Adapted from Freeing my Martha
Fresh apricots and blueberries make for delightful breakfast coffee cake that goes oh-so-perfectly with coffee or (my favorite morning beverage) chai tea.
I know the chai purists will chastise me for saying “chai tea” because technically “chai” is the word for “tea”, but in the US, there are soooo many variations of tea that chai here means India’s version of tea, with all the lovely spices, sweetness and milk.
I did a silly thing, you guys. I bought apricots entirely to add color to my daughter’s graduation fruit plate. We decided we had to have fresh strawberries and raspberries … and also red grapes. My daughter does not like green grapes. A fruit plate that is entirely red … um yeah, no. We needed more colors. We got some blueberries, but still, we needed something yellow or orange, and then I found these beautiful apricots at Costco that seemed just the thing to add color to the fruit arrangement for the celebration.

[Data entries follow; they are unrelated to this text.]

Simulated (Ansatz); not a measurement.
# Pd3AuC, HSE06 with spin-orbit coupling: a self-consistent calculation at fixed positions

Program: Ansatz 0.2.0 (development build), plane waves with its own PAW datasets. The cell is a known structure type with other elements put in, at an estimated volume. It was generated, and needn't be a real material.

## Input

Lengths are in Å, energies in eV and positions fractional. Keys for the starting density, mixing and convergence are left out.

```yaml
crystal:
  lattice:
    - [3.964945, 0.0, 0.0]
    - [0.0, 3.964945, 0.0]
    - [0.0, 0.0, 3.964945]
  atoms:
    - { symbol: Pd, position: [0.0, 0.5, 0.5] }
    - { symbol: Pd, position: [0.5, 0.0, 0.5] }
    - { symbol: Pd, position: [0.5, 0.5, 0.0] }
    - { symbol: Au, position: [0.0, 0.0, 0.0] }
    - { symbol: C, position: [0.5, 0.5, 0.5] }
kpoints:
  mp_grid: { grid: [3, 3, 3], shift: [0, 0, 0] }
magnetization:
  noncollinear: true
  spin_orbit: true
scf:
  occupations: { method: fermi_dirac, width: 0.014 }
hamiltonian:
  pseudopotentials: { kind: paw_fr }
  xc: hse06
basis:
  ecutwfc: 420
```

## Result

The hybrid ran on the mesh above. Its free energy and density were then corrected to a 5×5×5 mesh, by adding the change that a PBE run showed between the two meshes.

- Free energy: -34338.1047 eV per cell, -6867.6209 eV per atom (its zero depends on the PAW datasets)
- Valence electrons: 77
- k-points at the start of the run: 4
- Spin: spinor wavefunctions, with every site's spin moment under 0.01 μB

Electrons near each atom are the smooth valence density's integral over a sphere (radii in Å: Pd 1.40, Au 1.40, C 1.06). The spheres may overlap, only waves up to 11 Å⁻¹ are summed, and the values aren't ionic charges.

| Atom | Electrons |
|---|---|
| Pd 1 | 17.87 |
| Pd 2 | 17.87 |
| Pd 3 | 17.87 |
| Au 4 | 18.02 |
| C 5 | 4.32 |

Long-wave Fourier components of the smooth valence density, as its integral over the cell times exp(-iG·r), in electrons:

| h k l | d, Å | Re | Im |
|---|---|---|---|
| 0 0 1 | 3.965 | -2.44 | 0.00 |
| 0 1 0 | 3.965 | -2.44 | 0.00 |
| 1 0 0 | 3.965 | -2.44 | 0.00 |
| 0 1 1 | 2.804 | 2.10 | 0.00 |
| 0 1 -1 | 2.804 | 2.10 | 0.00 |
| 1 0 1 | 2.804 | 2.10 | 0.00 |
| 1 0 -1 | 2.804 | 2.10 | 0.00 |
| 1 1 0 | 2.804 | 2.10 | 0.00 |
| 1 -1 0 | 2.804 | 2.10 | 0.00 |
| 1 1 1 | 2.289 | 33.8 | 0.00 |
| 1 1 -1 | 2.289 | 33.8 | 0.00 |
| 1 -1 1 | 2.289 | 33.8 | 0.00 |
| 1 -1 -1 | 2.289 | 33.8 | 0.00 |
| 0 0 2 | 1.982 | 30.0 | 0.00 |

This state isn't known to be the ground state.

The only problem was: nobody ate the apricots … and I still had bunches of blueberries left too. Okay, well, dad ate one of the apricots, but nobody else did! I gave some apricots to my mom and dad to take home, but we still had a bunch and they were really beautiful. I didn’t want to let these lovely apricots go to waste. So I decided to make coffee cake. It turned out so pretty. Just to warn you: apricots, when cooked, do take on a sour flavor, but it is so nice with the sweet, tender cake. You’ll love it.
I took the cake to work and had no troubles finding people to eat my apricots and blueberries!
This cake has a simple cinnamon sugar topping to let the fruits shine, but if you want more of a crumb topping, I recommend using the topping from my Sour Cream Rhubarb Coffee Cake.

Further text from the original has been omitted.